Trained for Turnaround

Trained for Turnaround

Trained for Turnaround

Intensive work with school board in state-managed Breathitt County district makes a difference
Kentucky School Advocate
September 2015
By Madelynn Coldiron
Staff writer 
When the state education department took over management of troubled school districts in the past, state managers ran day-to-day operations – finances, personnel, instruction – on behalf of the state’s education commissioner.

The school board, relegated to an advisory role, did not receive that same kind of focus.

That changed with state management of the Breathitt County school district, begun in December 2012. As Breathitt County completed its second year under state control, KSBA began providing first-of-its-kind intensive training targeted to the needs the board itself identified.
PHOTO: KSBA Board Team Development specialist Jean Crowley discusses a point with Breathitt County school board Chairwoman Ruschelle Hamilton following the board’s July 28 meeting. At left is board secretary Stacy McKnight.
“I think it’s working great,” said Hiren Desai, associate commissioner of the state education department’s Office of Administration and Support, who recruited KSBA in January this year to work with the Breathitt County board after it had asked for training. He praised the work of KSBA Board Team Development specialist Jean Crowley, who has made regular trips to the district to provide the in-depth training.

“One of the most important pieces was that we wanted the Breathitt County board members to have a say in what they felt their needs were,” Crowley said. At a retreat, the board and KSBA laid the groundwork and also used board self-evaluations completed by each member to identify strengths and areas for growth, Crowley said.

This information was developed into a training calendar for 2015, using KSBA’s Leadership Guide and its Academy of Studies as a foundation.
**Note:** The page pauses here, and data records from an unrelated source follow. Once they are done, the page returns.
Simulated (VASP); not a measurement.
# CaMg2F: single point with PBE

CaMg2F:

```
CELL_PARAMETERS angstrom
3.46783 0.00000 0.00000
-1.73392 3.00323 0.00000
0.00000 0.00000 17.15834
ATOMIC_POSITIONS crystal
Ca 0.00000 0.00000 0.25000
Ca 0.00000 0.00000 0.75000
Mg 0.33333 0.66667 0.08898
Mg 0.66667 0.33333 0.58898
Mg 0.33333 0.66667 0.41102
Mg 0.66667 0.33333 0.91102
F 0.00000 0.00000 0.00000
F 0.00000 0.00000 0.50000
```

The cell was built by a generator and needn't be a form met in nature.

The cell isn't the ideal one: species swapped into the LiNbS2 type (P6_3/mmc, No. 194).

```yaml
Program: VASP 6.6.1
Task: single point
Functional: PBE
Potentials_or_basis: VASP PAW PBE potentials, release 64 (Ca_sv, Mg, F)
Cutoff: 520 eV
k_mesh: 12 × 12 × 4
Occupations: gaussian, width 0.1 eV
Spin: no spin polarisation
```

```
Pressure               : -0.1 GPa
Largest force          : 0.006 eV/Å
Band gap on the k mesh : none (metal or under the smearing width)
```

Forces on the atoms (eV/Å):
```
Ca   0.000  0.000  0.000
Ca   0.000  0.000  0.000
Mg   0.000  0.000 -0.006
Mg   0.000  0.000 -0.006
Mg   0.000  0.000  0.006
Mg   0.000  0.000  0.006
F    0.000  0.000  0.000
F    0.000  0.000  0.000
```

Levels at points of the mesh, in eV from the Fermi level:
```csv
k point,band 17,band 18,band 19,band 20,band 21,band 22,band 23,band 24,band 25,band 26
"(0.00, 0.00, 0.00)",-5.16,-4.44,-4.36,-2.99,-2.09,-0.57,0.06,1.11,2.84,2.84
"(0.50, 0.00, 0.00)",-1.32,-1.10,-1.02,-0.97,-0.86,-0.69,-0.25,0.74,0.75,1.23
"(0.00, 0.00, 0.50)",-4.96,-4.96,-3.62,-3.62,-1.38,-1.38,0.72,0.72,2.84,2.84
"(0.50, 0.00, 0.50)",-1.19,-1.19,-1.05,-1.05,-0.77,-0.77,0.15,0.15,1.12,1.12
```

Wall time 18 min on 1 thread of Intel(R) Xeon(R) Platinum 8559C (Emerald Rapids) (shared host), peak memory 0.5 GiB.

“What KSBA wanted to do was provide the members of that board with opportunities to develop their knowledge and skills to become an effective board team,” Crowley said. The board’s initial focus was on finance and holding efficient board meetings.

Crowley usually travels to the district twice a month, once to train, the other to attend board meetings to provide input and governance coaching based on her observations.

The on-site training is an advantage, said board member Rebecca Watkins and board Vice Chairman Albert Little. They said it is easier for the board to learn more in that setting about finances, ethics and other areas.

“The financial part has been a boon to me, in helping plan the budgets and things,” Little said.

Board members receive training at KSBA conferences, but Desai agreed there are advantages to on-site training.

“The issues we’re giving training on are important – it’s governance and finance. For new board members, you can’t overemphasize the fundamentals,” Desai said. “This board has not had an opportunity to work together as a full board of education – two of these board members came on board right at the beginning of state management – so the more we can build their confidence, and the more we can build their capacity, the more equipped they’re going to be to take back over from us when we leave.”

Two other board members are relatively new: Chairwoman Ruschelle Hamilton was appointed to the board just a few months before state management began and a fourth member, George Johnson, took office in January 2015.

Hamilton said the training is “very detailed, comprehensive. Jean’s there to answer the questions that we have and guide us through the issues we feel like we need to address.”

To give Breathitt board members “a vision” for getting out of state management and an example to follow, Crowley invited Floyd County Schools Superintendent Henry Webb and board Chairman Jeff Stumbo to talk to them about how that district worked its way back to self-governance.

The teamwork aspect of working with Crowley, a former Danville Independent school board member, also is important to the Breathitt board.

“It feels like she’s an ally to us, she sees what we’re going through, understands it and can help guide and direct us,” Hamilton said, adding the sense of trust allowed the board to be more receptive to the training.

“I actually feel more involved,” Watkins said. “I feel like we’re more whole as a board and I feel like we all have the same intentions.”

Johnson said he would recommend the process for any district, “whether they were having troubles or not.”

Newly hired superintendent David Gibson praised the expertise the board has developed through the training. “I think it’s going to benefit our district and benefit our students tremendously,” he said.

State management of the district will continue to September 2017, at which time the Kentucky Board of Education will evaluate whether state management is still required.